Where are the advocates for businesspeople and investors in President-elect Barack Obama's incoming administration?
Where are the advocates for businesspeople and investors in President-elect Barack Obama's incoming administration? So far, not one of his cabinet appointments, especially those dealing with the economy, has any significant business experience, and there is little to be seen on the résumés of the likely candidates for as-yet-unfilled positions.
The appointees are brilliant economic thinkers, but they need some colleagues with real-world business experience to add reality to that brilliance.
Some might argue that the business background of key members of the Bush administration — from the president himself to Treasury Secretary Henry Paulson — did no good for the economy.
But going to the other extreme — totally ignoring experience in how the business world works — is unlikely to be good for the country as a whole or for investors. This is particularly true for the senior economic-policy team.
The Obama economic team so far is dominated by academics with no real-life experience, from his choices for Treasury secretary to chairman of the Council of Economic Advisers to secretary of commerce.
If the business community was overrepresented in the Bush administration, it looks to be underrepresented in the incoming Obama administration.
All the nominees so far, and most of those on the list of likely candidates for other key positions, have spent their entire working lives on the government payroll, in academia or at think tanks. Few have had to worry about making a profit to meet the payroll.
For example, Timothy Geithner, whom Mr. Obama nominated as Treasury secretary, has no experience in private banking or finance. Mr. Geithner's career took him through the Department of the Treasury to the International Monetary Fund to the Federal Reserve Bank of New York.

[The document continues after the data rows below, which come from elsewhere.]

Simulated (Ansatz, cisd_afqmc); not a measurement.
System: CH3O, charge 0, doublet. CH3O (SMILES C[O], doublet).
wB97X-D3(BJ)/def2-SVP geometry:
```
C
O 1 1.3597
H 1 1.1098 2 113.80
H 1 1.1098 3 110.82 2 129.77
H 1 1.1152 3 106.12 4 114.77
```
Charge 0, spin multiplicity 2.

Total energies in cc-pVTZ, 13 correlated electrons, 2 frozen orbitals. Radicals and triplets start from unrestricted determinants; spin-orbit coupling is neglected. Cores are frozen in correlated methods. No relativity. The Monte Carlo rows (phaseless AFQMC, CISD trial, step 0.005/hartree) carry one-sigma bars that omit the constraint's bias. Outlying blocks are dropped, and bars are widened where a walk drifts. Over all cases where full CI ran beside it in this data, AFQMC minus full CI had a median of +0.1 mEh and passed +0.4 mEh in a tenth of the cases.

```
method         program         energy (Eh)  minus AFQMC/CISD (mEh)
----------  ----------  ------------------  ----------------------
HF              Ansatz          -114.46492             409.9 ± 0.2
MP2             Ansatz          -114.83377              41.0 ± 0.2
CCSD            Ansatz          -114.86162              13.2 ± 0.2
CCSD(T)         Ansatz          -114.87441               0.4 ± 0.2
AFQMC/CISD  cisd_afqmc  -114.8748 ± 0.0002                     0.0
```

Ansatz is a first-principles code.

Christine Romer, the nominated chairman of the Council of Economic Advisers, has been an academic all her working life and is a professor of economics at the University of California, Berkeley.
Bill Richardson, nominated to be secretary of commerce, has been a career politician except for two brief periods when he was president of the Richardson Trade Group, a Santa Fe, N.M.-based international-trade consulting firm, and a managing director of Kissinger McLarty Associates, a strategic-advisory firm in Washington. He also served on several corporate boards in between elected office.
Peter Orszag, nominated to be director of the Office of Management and Budget, is another academic who has spent his career either in the protected world of government service or think tanks.
Other Obama economic advisers likely to be named to key positions, such as former Treasury Secretary Lawrence Summers, and Austan Goolsbee, an economics professor at the University of Chicago, likewise have no business experience.
Mr. Obama could strengthen the economic team by adding some recently retired business executives or by luring some currently employed executives to government service.
They would provide advice on the real effects, as distinct from academic theories and guesses, on employment and investment of various tax policies.
Mr. Obama has promised changes to current policies which will have large effects on the business and investment communities, including changes in corporate taxes, capital gains and dividend taxes, health care, trade policy and labor policy.
He shouldn't develop such changes without input from the private sector through some members of his team.
Mr. Obama has said he doesn't want a team solely comprising those who agree with him, but so far, there is no obvious contrary opinion on the economic team.
The private sector needs some advocates in the new administration, if only because it will find few in Congress where its natural allies, the Republicans, have been reduced to a virtually helpless minority.